Montreal Mirror

Garage rocks

Garage Beirut in the Concordia Ghetto serves tasty, home-style Lebanese fare

by BARTEK KOMOROWSKI

January 26, 2012

GARAGE BEIRUT

ADDRESS: 1238 Mackay
PHONE: (514) 564-2040
HOURS: MON 12 p.m.–3 p.m., TUE–THU 12 p.m.–10 p.m., FRI 12 p.m.–11 p.m., SAT 5 p.m.–11 p.m., and SUN 11 a.m.–3 p.m.
BEST FEATURES: Super juicy shish taouk
ALCOHOL: Yes
WHEELCHAIR ACCESS: No
VEGETARIAN FRIENDLY: Yes
CREDIT CARDS: Yes
PRICE: $10–20 per person (before drinks, tax and tip)
★★ 1/2 out of ★★★★

Most Montrealers’ experience with Lebanese food is limited to that which comes from the ubiquitous shop with the vertical meat-laden spits. As anyone from Lebanon will tell you, this is hardly an accurate representation of their homeland’s rich culinary tradition. For a more accurate portrayal of Lebanese cookery, you might head to Garage Beirut, a tiny, inexpensive restaurant in the Concordia Ghetto. I met my friends Natasha and Adam there on a recent Tues­day evening for a little pre-movie bite. A proper Lebanese meal begins with a selection of shared mezze (appetizers). On the recommendation of our chatty neighbours, we ordered some baba ghanoush ($7), the familiar roasted egg­plant paste. Garage Beirut’s version was good but unremarkable. I prefer it be a little smokier, lemonier and slightly saltier.

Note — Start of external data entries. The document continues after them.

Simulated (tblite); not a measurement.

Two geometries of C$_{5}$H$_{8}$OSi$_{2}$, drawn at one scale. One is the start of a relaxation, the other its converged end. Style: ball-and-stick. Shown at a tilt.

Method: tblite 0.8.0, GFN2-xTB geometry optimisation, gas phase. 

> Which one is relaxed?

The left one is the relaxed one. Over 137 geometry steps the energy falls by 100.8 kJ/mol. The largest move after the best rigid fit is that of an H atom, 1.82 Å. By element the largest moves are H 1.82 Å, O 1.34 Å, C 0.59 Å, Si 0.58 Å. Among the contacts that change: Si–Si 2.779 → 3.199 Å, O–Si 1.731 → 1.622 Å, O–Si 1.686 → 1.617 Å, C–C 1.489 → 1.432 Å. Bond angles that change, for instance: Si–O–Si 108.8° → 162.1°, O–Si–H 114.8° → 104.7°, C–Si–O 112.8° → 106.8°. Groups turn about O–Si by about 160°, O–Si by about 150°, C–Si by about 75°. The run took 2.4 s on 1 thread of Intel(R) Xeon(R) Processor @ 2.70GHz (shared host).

Another familiar item we tried was hummus. This one with a twist: it was topped with almonds and ground lamb ($8). The hummus itself was smooth and creamy, and the flavours of the chick­peas and the fried, ground lamb were wonderfully complimentary. The crunchy, toasted almond slivers provided a delightful textural counterpoint. I might have preferred it served warm, however, as is the case at other restaurants.

Another one of our mezze was halloum ($6.50), a salty, firm, unripe cheese customarily served fried or grilled. Ours was lightly dusted with flour, fried to a light golden brown and accompanied with slices of tomato and cucumber. Halloum is always salty, but this one was especially so. The vegetables and pita were essential to cut the salty bite. A lemon wedge to sprinkle on the cheese would’ve been nice, to further cut the salt and give it all a little zing.

Our final mezze was something called kishek, an item I haven’t seen before on a Lebanese menu in Montreal. It’s a rich porridge made of cracked wheat and fermented milk. There were two versions on the menu; we chose the one with chunks of lamb ($9). Fermented milk, especially when heated, emits a rather pungent aroma. As a result, the flavour took a little getting used to, but all three of us enjoyed it. Be warned: if stinky, weird tasting cheeses aren’t generally your thing, this dish might not be for you.

We continued our meal with a large bowl of fattouch ($11), a traditional Lebanese salad, and a mixed grill plate ($22). I’ve had many versions of fattouch, each with a slightly different composition. This one was largely made up of crisp, green lettuce, with only a small amount of onion, tomato and other vegetables, which made it particularly light and airy. Unlike the fattouch you find at the likes of Basha, doled out from a hotel pan and usually soggy, this one was made to order and very crisp. The fried pita chunks, the signature ingredient of a fattouch, were nice and crunchy. The bright, fresh flavour of this salad was a nice antidote to the heavy funk of the kishek.

The mixed grill plate included two skewers of shish taouk, two skewers of kefta and one skewer of beef, plus some hummus, garlic sauce and a smattering of those alarmingly fluorescent pink pickled turnips. As mentioned, the shish taouk at Garage Beirut is grilled on individual skewers, not a giant vertical spit, which makes a huge difference.

The chicken chunks had a wonderful lemony aroma and were unbelievably tender and moist. A little dab of Garage Beirut’s super potent garlic sauce made them sing. The kefta had a nice springy texture and was nicely seasoned but was no sensation. The same was the case with the beef skewer; the meat was moist and tender but otherwise a bit plain. Though glad I tried them all, on future visits to Garage Beirut I’ll be focusing on the shish taouk.

We concluded the meal with a piece of kanafeh ($4.50), a rich, buttery semolina pastry soaked with lemon juice and fragrant orange blossom water. The piece was so generous that it easily served as a satisfying dessert for all three of us.

If you happen to be downtown and in the mood for Lebanese food, consider eschewing the regular fast food joints for the low-key charm and the fresh, homey food of Garage Beirut.